Grabango announced it has raised an additional $14.7 million in venture capital amidst this surge in interest. The round brings the company’s total raised to date to $32 million following a $12 million round in July 2019 that was led by Propel Venture Partners, with participation from Ridge Ventures, Abstract Ventures, Commerce Ventures, and Founders Fund.
Grabango’s product, which the company claims doesn’t use facial recognition or deliver data to third parties, is highly scalable. It’s designed to work in stores with more than 100,000 square feet of floor space and can track hundreds of shoppers at once. (Current store deployments range from 2,000 to 50,000 square feet.) Moreover, the system can keep tabs on “hundreds of thousands” of SKUs to inventory stock, and it integrates with existing point-of-sale systems and store operations platforms.

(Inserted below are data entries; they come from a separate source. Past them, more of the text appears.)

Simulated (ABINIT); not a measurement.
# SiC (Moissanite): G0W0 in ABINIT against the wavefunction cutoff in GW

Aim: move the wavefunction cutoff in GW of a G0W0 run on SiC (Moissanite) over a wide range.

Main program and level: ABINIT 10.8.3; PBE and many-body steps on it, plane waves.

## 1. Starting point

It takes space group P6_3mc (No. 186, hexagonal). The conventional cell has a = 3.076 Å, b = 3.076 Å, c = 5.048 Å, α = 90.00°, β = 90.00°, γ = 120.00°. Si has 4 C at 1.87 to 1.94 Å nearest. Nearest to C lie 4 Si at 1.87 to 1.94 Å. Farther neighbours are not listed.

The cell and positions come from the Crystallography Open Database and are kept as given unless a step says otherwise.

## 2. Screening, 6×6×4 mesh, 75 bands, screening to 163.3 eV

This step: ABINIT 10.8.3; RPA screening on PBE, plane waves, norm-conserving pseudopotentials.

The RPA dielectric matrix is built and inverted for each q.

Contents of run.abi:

Glaser says the goal is high fault tolerance, which is why the bulk of processing is performed on-premises by a dedicated PC that doesn’t require an internet connection. Grabango’s proprietary item-tracking cameras are both lightweight and inexpensive to manufacture, reducing the cost of install. Stores benefit from greater vision coverage, which helps Grabango generate three-dimensional floor plans and reduce the chance a purchase isn’t recognized as the result of occlusion.
“Grabango employs … proprietary hardware that visually fades into the store’s ceiling. Other providers use off-the-shelf camera technology that results in a much less natural [and less] comfortable shopping environment,” chief business officer Andrew Radlow told VentureBeat via email. “The size of the store does not impact the system’s accuracy, as the system scales linearly. We designed the Grabango system to be truly dynamic and able to cover the entire shopper space, irrespective of how large.”
The system’s machine learning algorithms can recognize objects with a claimed 99.9% accuracy. And unlike Amazon Go, which requires customers to download an app and log into an account before they begin picking things off of shelves, Grabango-powered stores retain their existing cashier setups. Shoppers can check out conventionally with cash, a credit card, a debit card, or SNAP benefits, or they can opt into a cashierless experience with Grabango’s app. In that case, checkout is automatic — customers can walk out by scanning a QR Code to confirm that they’ve finished shopping.
“We are unaware that any other technology competitor has an end-to-end redundant system architecture,” Radlow said. “In the event of an error, customers can easily request a refund from the receipt page on the Grabango app. Customers identify the item in their receipt, select a reason code for requesting the refund, and Grabango customer support will process the request.”
Grabango is currently targeting the U.S., where Glaser said the company’s focus will remain for the foreseeable future. The optimistic plan is to capture the top 30 grocers and top 10 convenience store chains in the U.S. as clients in the coming years. To do so, Grabango has to go head to head with a bevy of new startups, including Zippin and Trigo Vision. It’s well on its way — since Grabango’s incorporation five years ago, the startup has amassed 29 patents related to checkout-free technologies and signed on clients it claims together serve over 600 million shoppers per year.